The road, which I wouldn’t want to drive my car over, was loosely paved with stones ranging in size from a man’s fist to a baby’s head. Water bars crossed at odd intervals and the cool, gray surface of slick rock rose in lumps from the road bed’s sand like shields abandoned on an ancient battle field. Tilt the whole image at a precipitous angle, throw in a few switchbacks, and you get a sense of the surface my five team mates and I found ourselves flying down at mile 96 of the Rapha Gentlemen’s Race.
I had thought that I was being challenged much earlier in the day as our team, having started last of among 21 others, passed two others in quick succession. Back then (months ago?) I thought a challenge was holding my friend’s wheel on a small hill; the 135 miles would be easy. Now, legs tired and mouth dry, jersey crusty with salt, bike damaged and knee bloodied, I realized that the race was crazy in concept and execution — anything but easy. So, I rode my brakes down the hill, swooping from left to right seeking a smoother line. I skidded around turns and held on tight. At the bottom, the team paused to regroup. We all shared a common look, which said: “Dear Rapha, I will ride my bike from here to the moon, so long as I do not have to ride my road bike down anything like that, ever again. Sincerely, Team Bicycling.”
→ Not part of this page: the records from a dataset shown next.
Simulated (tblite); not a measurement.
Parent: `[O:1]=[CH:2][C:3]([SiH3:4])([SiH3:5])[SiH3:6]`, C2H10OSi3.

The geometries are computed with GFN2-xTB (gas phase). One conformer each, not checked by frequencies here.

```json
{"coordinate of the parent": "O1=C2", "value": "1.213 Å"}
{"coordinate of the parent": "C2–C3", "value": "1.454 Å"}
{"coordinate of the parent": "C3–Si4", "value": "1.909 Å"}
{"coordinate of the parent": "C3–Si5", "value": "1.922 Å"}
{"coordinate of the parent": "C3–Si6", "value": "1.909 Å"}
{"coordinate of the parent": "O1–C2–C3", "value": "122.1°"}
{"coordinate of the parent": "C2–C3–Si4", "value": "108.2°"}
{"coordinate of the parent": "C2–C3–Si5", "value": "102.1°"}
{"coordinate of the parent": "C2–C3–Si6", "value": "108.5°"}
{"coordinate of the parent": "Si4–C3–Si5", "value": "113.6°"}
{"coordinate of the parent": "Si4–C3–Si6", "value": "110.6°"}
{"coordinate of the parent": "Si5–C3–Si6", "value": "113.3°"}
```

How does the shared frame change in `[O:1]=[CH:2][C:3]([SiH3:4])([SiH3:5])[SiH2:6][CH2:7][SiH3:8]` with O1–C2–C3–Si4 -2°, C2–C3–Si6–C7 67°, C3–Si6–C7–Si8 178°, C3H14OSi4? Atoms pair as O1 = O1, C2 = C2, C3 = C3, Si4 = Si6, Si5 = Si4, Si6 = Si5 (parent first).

Fortunately, things got a little easier from there, even as we crossed over Blue Mountain once more and then embarked on an endless series of rolling hills. Over the course of the day, every rider on our team tested his or her limits. Maybe that was the point? We rode safely down Bake Oven Road, managed to keep turning the pedals harder than other teams, and remained friends after finishing — all minor miracles. That we set the day’s fastest time on the course — well, that was just old fashioned hard work.